By KAYLA NAZAIRE
The University of Maryland is the biggest looming threat to what is left of the Lakeland community, a renowned social psychiatrist said on April 17.
“They obviously need to grow,” Dr. Mindy Fullilove told community members at a town hall at Washington Brazilian Seventh-day Adventist Church, located where the old Lakeland School once sat. “Where are they going? They’re coming this way. They’re coming every way. They’re coming for the whole city.”
The city’s Restorative Justice Commission invited Fullilove, professor of urban policy and health at New York City’s The New School, to discuss her book, Root Shock: How Tearing Up City Neighborhoods Hurts America and What We Can Do About It, as a part of the commission’s series of events exploring restorative justice.
Fullilove said she began her research in 1986 in the San Francisco Bay Area, studying the AIDS epidemic. However, the community was also overrun by a crack epidemic, violence and post-traumatic stress as a result of that violence.
“And so we said to ourselves, why are so many epidemics happening?” Fullilove told the audience of more than 50. “And we knew that where they were happening were [in the] disinvested cities of the United States.”
Answering the question of how these once-thriving neighborhoods disintegrated over time became the focus of Fullilove’s work.
She showed old photos of Pittsburgh — images by photographer Charles “Teenie” Harris of community-organized parades and men playing checkers on the street — before urban renewal. She said they reminded her of old photos of Lakeland.
“This is a healthy community,” Fullilove said of historic Lakeland. “This is the true foundation of all health, all mental health, all physical health. … People are living together and helping each other.”
However, much like in Pittsburgh and Lakeland, urban renewal was carried out in 993 cities across America — all told, some 2,532 projects. Two-thirds of residents displaced by those projects were Black, and three-fourths were people of color, according to Fullilove. The result, she said, was “crippling.”

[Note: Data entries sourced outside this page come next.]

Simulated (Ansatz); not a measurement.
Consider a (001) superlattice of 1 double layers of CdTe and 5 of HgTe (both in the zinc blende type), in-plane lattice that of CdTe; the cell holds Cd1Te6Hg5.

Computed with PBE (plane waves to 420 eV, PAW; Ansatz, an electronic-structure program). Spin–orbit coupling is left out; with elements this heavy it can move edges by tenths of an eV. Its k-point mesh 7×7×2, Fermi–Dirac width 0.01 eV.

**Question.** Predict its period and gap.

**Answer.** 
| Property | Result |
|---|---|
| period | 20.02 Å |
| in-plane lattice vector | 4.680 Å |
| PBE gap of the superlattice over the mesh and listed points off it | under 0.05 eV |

Urban renewal occurred largely between 1949 and 1974 as part of the federal government’s effort to modernize cities and update aging infrastructure.
From the 1960s through the 1980s, the city’s urban renewal efforts in Lakeland demolished 104 of the community’s 150 homes, displacing two-thirds of the families that lived there.
“We don’t take blows easily as human beings; we’re hurt by them, and the hurt doesn’t go away. It goes into our bodies,” Fullilove said.
Today, Lakeland deals with the lingering effects of urban renewal, Fullilove said, and is now grappling with an abundance of high-priced student housing and few single-family homes. Fullilove called student housing “a form of gentrification.”
Fullilove said Lakeland is unique because it was incorporated into a college town. Yet while the university can seem like a “rapacious growth machine,” as she noted, it also can be a resource for the community.
Fullilove, who once taught at Columbia University, shared how that university swallowed up neighboring family-owned businesses and replaced them with high-end facilities in the name of progress.
Fullilove cited four pillars of a healthy society that were evident in Lakeland before the city’s urban renewal initiative: connection to nature, care for the children, social spaces and lots of small, affordable houses.
College Park City Councilmember John Rigg (District 3) asked Fullilove how to restore Lakeland, which has no land available to rebuild the 104 displaced homes. Lake Artemesia now covers two-thirds of historic Lakeland, Rigg said. The city does not own the lake, which is part of the Prince George’s County parks system.
“What if we understand Lakeland in another way?” Fullilove responded. “What if we understand Lakeland as the four pillars of a healthy urban habitat? And what if we said restoring Lakeland is lifting up what it taught us?”